As you all know (or if you don't know you're not very careful readers - for shame!) my discipline is English. Now, English is a feminized discipline, just as many disciplines in the humanities are. It is also a discipline that pays a lot of attention (in the classroom, in the scholarship) to issues surrounding gender and sexuality (in literature). In fact, when I came to the discipline as an undergraduate, this was one of the things that attracted me. I was intrigued by a course of study that allowed me to explore my identity as a woman and that honored my burgeoning feminism.
The truth is, I didn't have much contact with male faculty during my undergraduate coursework. For one thing, I was minoring in women's studies and - surprise, surprise - most people who teach women's studies courses are women. For another, I did have a few male faculty in lower-division classes, but most were adjuncts (and thus oppressed by the system and thus not particularly invested in exerting certain kinds of authority over me, the nubile and brainy undergraduate) and one was a professor on the verge (like days away from) of retirement, and so was less interested in exerting authority than in having us all do shots of Ouzo in class (I kid you not). And so, I had a very skewed vision of what the discipline of literary studies looks like and of what my future as an academic in English would look like when I decided, as a junior in college, that I wanted to be a professor when I grew up.
Of course, though, this idyllic period of ignorance was short-lived.
From the ages of 21-22 the following things happened:
- A male professor, whom I liked very much, agreed to write a letter of recommendation for me. In this letter, he declared that I would be an "ornament" (direct quote) to any program that accepted me. I know, I know - he was just trying to indicate how great I was right? Yeah, except I doubt that he indicated the greatness of male students with words like "ornament."
- At the first conference I attended, a conference that is primarily attended by women, I was chatting along happily with a male scholar - about my work, about my interest in the conference, about going to grad school - but when someone interrupted to tell him goodbye, I turned back to my mentor. She said, "Don't talk to me! Keep talking to him! Don't you know who that is?!?!" and she turned her back on me. When we left, my mentor revealed that the man to whom I'd been talking was Very Important and that all of the other women (academics and feminists, mind you) were in a snit over the fact that I monopolized him and that he was so interested in talking to me (i.e., that his attention was diverted by a pretty young thing). I could tell you more stories in this vein, but this I think is illustrative enough.

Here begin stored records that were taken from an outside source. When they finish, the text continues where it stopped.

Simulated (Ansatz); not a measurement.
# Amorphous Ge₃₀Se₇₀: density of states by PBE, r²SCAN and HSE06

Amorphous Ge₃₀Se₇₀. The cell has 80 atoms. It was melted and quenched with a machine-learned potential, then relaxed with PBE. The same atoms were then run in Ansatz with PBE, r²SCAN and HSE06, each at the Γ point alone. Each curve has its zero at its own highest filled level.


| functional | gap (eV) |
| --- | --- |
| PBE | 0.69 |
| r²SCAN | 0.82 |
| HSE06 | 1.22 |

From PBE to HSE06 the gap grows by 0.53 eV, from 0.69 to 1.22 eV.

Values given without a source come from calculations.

- I chose as a reader for my MA thesis a male professor, who proceeded to, in a conference with me, with his office door closed and with only a little light on, to go on and on about a particular passage that I was analyzing - and only that passage - which was incredibly sexually explicit. He then loaned me his copy of a book by Norman Mailer, complete with his marginal notes. I felt incredibly uncomfortable.
- In each of these contexts, I was a woman first and my ideas came second. I either had to accept the benefits I could get from this (thus being complicit in being objectified) or I had stridently to refuse any such attentions. At the end of the day, I'm not the sort to stand up for what's right if it's going to get in the way of my ambition, so I've attempted to walk the fine line of letting the fact that I'm a woman work for me without ever becoming involved in anything that I feel is truly inappropriate.
- More prestigious/advanced male scholars can be fantastic and influential on one's work, but not all of them are true mentors. If a guy is looking at your boobs while you talk about your research, he is not your mentor.
- Even your female, feminist mentors may pimp you out at the first opportunity.
I'm going to end with two stories.
Once upon a time, Dr. Crazy attended a conference, and at that conference, she attended a discussion-oriented session in which the audience was expected to participate. The room was pretty full, and Dr. Crazy had to sit toward the front. Dr. Crazy hadn't planned on contributing to the discussion, actually, because it was filled with the OMG and she was tired and she just didn't want to deal. The problem was, at one point in the discussion, she couldn't stop herself from speaking up about something that she had some expertise about. When Dr. Crazy speaks up once, it's pretty much Goodnight, Nurse and she'll be speaking until the discussion is over. So she spoke. And she made some good comments, or at least she felt that she did, and the couple of other women in the room had come up to her afterward to say that they enjoyed what she had to say.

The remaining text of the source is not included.